Ronnie McDevitt’s book is a wonderfully chronicled tour guide through the carnage of the national team’s soul in the aftermath. Knowledgeable and well researched, there are points at which you catch yourself gasping at the sheer madness of it all, along with not a little pining for some aspects of an era which seem utterly naive and quaint.

The realities in terms of hard stats, heady successes and abject failures are well enough known. Joe Jordan’s match-winning goal against Czechoslovakia that sent Scotland to their first World Cup finals in 16 years in West Germany – sound-tracked by the near-maniacal “It’s there!!!” commentary of STV’s Arthur Montford – was the starting gun. The humiliating nadir of a 1-1 draw against Iran in Argentina and the Tartan Army flicking V-signs at Ally Macleod and his players – notwithstanding Archie Gemmill’s subsequent wonder goal against Holland – was the final curtain, a denouement that had implications for the national psyche well beyond the football field.

What makes this such an enjoyable retro-trip is being reacquainted with features of the game which nowadays could only be regarded as verging on the ludicrous. Scotland playing three Under-23 games in the space of 16 days in January 1972, for example. Blackpool refusing to release Tony Green for a squad call-up due to their involvement in the Anglo-Italian Cup final. A home international against Wales being scheduled for the same evening as Rangers played Dynamo Moscow in the Cup-Winners Cup final, meaning that the stony-faced SFA hierarchy refused to countenance a live transmission of the latter.

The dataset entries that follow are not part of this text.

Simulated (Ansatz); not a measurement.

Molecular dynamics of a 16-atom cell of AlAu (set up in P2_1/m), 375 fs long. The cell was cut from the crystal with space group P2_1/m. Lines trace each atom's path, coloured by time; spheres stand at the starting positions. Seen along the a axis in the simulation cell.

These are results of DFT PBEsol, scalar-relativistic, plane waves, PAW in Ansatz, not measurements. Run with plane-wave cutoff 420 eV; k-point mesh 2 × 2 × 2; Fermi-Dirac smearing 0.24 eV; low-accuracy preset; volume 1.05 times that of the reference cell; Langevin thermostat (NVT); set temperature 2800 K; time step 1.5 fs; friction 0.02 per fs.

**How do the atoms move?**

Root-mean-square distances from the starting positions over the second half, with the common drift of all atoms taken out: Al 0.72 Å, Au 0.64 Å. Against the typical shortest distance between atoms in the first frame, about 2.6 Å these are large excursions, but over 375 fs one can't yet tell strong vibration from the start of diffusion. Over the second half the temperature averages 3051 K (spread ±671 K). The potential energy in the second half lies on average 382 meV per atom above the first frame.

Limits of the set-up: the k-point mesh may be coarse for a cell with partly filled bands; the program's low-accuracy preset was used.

Of course it wasn’t all quirky and surreal. McDevitt presents an honest and balanced account of the indefensible behaviour of some Scotland supporters on their biennial trips to Wembley which seemed to worsen as the years progressed, and was not confined to smashing goalposts and ripping up strips of turf – serious assaults, trashing premises and all sorts of grim anti-social activities were perpetrated by a few but often condoned or laughed off by many. A younger age profile among the travelling support is attributed as a factor and a lengthy list of incidents in and outside London after the 1979 game signposted the beginning of the end for the world’s oldest international fixture.

Players were also guilty of letting themselves and the team down, as references to drink-fuelled misdemeanours across the continent from Largs to Copenhagen remind. It was no coincidence that as a tumultuous decade faded away Scotland had the sobering presence of Jock Stein at the helm. The party wasn’t over, but it had to be run in a different way.